Scientists at Nanyang Technological University’s School of Mechanical and Aerospace Engineering in Singapore have developed a flexible iontronic dual-responsive artificial skin (i-DAS) that is sensitive to an external object’s applied pressure as well as its approach. In addition, exceeding the ability of natural skins, this artificial skin can gather information on the type of material and composition of an approaching object.
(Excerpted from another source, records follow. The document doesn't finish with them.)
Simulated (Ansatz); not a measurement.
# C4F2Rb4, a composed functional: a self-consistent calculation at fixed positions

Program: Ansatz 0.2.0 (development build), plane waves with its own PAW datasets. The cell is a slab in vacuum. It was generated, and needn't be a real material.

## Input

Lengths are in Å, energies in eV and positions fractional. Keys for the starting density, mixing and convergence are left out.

Details on the development of this sophisticated artificial skin were published in the journal Small (“A Dual-Responsive Artificial Skin for Tactile and Touchless Interfaces”). The study was led by Yifan Wang, PhD, an assistant professor at Nanyang Technological University. Applications of such dual-responsive artificial skins are multifarious, ranging from next-generation electronics including intelligent robotics, human–machine interfaces, virtual or augmented reality, and artificial intelligence, to advanced prosthetics.
“We created artificial skin with sensing capabilities superior to human skin. Unlike human skin that senses most information from touching actions, this artificial skin also obtains rich cognitive information encoded in touchless or approaching operations,” said Wang. “The work could lead to next-generation robotic perception technologies superior to existing tactile sensors.”
Conceptual overview of the functions of the i-DAS. [Yifan Wang]
Earlier work on dual-responsive sensing relied on electrostatic induction. This involves measuring changes in signal amplitude under various stimuli. Unfortunately, signal polarities make it hard for such devices to tell the difference between stimuli unambiguously without information on interaction history. Capacitive pressure sensors are capable of touchless detection, including signals with opposite polarities, and therefore outcompete earlier resistive sensors. Despite these achievements, advances in proximity perception or approach switches, have been limited.
In the current study, researchers leveraged the high-capacitive nature of the electrical double layers (EDL) that form within a highly porous iontronic sponge to engineer an enhanced artificial skin.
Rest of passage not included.